The story Morse is told about a portrait of a cast of a drowned woman is an actual one. Known as "L'inconnue de la Seine", she was a woman found in the Parisian river in the late 1880s and presumed to be a suicide since there were no marks of violence. She was never identified, but was seen as the epitome of female beauty and copies of her death-mask did indeed become must-have household objects from around 1900. Her face was used as the basis for the original 1958 CPR mannequin, "Resusci Anne".
After JCN has won the chess-match there is champagne going around. Professor Amory offers some to Professor Gradenko but he declines; to which Armory then says: "Come on old chap, Napoleon's dictum". Here he refers to the quote of Napoleon which states: "Champagne! In victory one deserves it, in defeat one needs it."
WPC Trewlove refers to a chess gambit as "Kronsteen's variation" - a reference to the chess master played by Vladek Sheybal in the film From Russia With Love.
The piece played on the glass harp at the beginning is Gnossienne n.1 by Erik Satie. The original arrangement is for the piano but an orchestral version arranged by Rachel Portman for the movie Chocolat (which plays during the flashback "Story of Grandmere and Grandpere") is also well-known.

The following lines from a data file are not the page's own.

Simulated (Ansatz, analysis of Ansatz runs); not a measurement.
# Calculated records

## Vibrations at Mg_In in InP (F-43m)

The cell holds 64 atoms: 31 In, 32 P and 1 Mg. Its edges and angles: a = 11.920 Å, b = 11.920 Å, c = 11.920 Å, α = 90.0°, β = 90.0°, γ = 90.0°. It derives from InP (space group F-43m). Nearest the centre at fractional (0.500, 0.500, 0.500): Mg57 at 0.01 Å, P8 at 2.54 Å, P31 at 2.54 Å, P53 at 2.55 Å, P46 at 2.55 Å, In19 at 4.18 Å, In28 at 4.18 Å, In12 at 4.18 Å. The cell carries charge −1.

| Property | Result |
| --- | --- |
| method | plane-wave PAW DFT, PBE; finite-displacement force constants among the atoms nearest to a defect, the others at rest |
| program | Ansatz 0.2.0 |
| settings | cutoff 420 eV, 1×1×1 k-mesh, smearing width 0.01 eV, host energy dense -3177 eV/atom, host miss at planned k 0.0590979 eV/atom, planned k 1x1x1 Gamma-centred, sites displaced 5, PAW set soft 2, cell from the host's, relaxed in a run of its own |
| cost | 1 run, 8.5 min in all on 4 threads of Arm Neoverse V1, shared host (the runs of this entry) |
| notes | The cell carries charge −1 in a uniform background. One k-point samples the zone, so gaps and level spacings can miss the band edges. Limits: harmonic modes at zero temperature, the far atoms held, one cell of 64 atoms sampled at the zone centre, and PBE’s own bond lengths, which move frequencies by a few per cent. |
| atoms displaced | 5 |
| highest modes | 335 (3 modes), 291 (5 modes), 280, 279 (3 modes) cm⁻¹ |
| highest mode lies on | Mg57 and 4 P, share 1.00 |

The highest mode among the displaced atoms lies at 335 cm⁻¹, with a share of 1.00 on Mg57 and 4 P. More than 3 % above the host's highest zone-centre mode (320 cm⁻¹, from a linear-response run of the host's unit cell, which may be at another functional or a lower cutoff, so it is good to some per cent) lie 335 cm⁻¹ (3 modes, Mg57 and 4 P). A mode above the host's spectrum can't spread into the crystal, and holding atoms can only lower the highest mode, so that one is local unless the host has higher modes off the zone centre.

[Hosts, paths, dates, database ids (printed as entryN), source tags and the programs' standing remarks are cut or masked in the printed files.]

The fictional Lovelace College is named after Augusta Ada King-Noel, Countess of Lovelace, or Ada Lovelace for short, often referred to as "the first computer programmer", after her work with Charles Babbage on his Difference Engine.
Colin Dexter: photo on the wall of Dorothea Frazil's newspaper office. Notably, it was announced in January 2017 that Dexter, author of the original Morse novels, had retired from his frequent role as extra and would no longer appear in the flesh on television. Dexter passed away a few months later, March 21, 2017.